@Momicrone
Yes small talk can be 'booorrrriiing', but it's often the way people meet and first connect, be it your close circle of friends or partner
It wasn't for me. I met my few friends and spouse through work or a common interest/hobby. There's not a single person I'd say I was friends with who I randomly met and clicked via small talk in a social setting, the street, or a pub/shop.
I met my OH through voluntary work and it was a very slow burn for us to get to know each other, in fact, several months before our first date. Neither of us jump into new friendships on a whim, we are both very reticent and take time to slowly integrate ourselves (both suffered bullying and abuse in earlier life so put up barriers to protect ourselves).

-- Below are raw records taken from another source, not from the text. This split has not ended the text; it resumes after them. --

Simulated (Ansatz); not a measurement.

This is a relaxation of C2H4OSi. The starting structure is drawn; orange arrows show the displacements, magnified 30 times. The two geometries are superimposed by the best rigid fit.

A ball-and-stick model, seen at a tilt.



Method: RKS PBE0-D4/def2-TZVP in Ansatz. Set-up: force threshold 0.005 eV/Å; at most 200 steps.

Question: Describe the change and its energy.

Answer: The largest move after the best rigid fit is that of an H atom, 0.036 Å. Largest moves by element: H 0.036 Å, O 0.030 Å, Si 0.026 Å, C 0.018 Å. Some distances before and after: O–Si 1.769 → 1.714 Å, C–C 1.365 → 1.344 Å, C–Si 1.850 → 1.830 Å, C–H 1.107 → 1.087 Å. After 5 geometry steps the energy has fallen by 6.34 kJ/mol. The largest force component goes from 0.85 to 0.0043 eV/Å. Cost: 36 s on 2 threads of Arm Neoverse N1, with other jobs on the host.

As for other friends, again, common interests/hobbies, again, slow burn to get to know people and build up trust/confidence.
The thing is that by taking time to make friends, they're more likely to be long term friends as we know we've got lots in common, trust/respect eachother, etc.
I contrast that with my sister, who basically played with anyone as a child, talks to anyone, has a huge circle of "friends", has had loads of boyfriends, etc., but she has no long term friends at all - and her life has been one drama after another of people taking advantage of her, broken relationships, "friends" snubbing her by not inviting her to parties, weddings, etc. Basically, none of her "friends" were real friends at all, just temporary acquaintances.